In my web 2.0 presentation ask the following question: "Which is a more
closely guarded secret, Google's search algorithm, or their system's
management process?" Then I point out that you can download the original
search thesis, and they've patented large portions of their current
search technology, but it's nearly impossible to find out about how they
manage their systems. Same is true of facebook, twitter, etc. The
ability to manage and control 1000s of servers is what gives these
companies their competitive advantage. I do know, for example, that
facebook runs about 1000 memcached servers in their caching tier, each
w/32G of memory, so that's a 32 terra-byte memory cache!

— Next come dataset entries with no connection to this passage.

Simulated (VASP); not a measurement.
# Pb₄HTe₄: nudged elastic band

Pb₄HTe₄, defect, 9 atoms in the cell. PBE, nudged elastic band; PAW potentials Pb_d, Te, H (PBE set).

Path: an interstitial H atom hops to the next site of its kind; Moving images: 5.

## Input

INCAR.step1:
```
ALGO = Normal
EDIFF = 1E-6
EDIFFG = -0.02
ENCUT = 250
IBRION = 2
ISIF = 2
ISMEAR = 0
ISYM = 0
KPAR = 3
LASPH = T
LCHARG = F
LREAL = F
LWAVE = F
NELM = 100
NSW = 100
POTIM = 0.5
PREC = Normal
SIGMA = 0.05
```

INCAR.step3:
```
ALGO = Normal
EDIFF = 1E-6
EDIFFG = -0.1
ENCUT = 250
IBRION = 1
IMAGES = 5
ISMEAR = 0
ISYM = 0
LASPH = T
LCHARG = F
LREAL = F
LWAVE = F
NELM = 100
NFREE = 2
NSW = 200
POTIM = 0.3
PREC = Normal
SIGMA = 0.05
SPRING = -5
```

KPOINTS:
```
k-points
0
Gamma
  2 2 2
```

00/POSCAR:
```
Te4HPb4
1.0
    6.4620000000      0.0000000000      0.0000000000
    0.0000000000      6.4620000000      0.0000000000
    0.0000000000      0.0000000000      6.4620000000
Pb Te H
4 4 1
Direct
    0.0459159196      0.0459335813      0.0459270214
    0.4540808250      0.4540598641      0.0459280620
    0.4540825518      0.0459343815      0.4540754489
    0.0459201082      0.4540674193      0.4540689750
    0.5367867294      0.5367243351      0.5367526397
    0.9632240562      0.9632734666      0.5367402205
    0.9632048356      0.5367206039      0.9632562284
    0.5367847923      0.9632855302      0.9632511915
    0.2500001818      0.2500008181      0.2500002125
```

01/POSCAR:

But say we set ThreadsPerChild to 20, even though we anticipate 1,000
unique
visitors within a few minutes of opening the application to the
Internet.
That would be a bottleneck. On the other hand, if we were to set it to
1,000,
that could lead to the HTTP server launching about 500 pre-fork
instances
of PHP. That would be resource contention (memory & CPU).

This is performance tuning, nothing more. It's just like setting max-act
in a memory pool on the i. To low and you don't optimize your hardware,
too large and you spend all your time thrashing.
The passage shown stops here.